The People’s Bank of China said Sunday it will cut the amount of cash for some lenders to set aside as reserves by 50 basis points from July 5, injecting 700 billion yuan ($107.1 billion) of liquidity into the financial system. The Shanghai and Shenzhen stock exchanges, the country’s two largest marketplaces, also issued statements late Monday to reassure investors that the risks from the sale of shares pledged as collateral are “controllable.”

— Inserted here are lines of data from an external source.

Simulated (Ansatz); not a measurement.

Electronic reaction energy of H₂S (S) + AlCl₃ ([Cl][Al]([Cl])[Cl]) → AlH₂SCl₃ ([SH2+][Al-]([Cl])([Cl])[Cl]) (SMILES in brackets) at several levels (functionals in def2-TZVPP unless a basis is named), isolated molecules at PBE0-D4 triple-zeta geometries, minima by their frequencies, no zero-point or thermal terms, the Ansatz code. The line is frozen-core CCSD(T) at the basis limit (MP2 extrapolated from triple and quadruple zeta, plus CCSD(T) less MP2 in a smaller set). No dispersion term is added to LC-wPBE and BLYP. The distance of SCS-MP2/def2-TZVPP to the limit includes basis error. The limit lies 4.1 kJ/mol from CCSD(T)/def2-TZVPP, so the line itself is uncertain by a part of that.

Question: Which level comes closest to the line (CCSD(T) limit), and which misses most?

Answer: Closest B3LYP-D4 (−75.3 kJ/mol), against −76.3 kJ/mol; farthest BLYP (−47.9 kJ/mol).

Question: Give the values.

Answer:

Still, stocks continued to fall this week. “If we don’t have multiple issues disrupting the market’s gentle sensibilities all at once, the announced RRR cut would have more immediate and lasting uplift to the onshore and offshore Chinese equities,” said Wendy Liu, head of China equity research and chief greater China strategist at Nomura. “Even now, investors may not be that bearish on the Chinese equity outlook, but they prefer to not to step up until visibility improves over multiple issues.”
Lynda Zhou, portfolio manager of Fidelity International, also points out that fundraising by the biggest banks related to the launch of Chinese depositary receipts (CDRs) have sucked a lot of liquidity out of the market.
That concern was reflected in the recent case of smartphone-maker Xiaomi Corp., which on June 19 shelved its much-anticipated plan to become the first company to issue CDRs on the mainland market.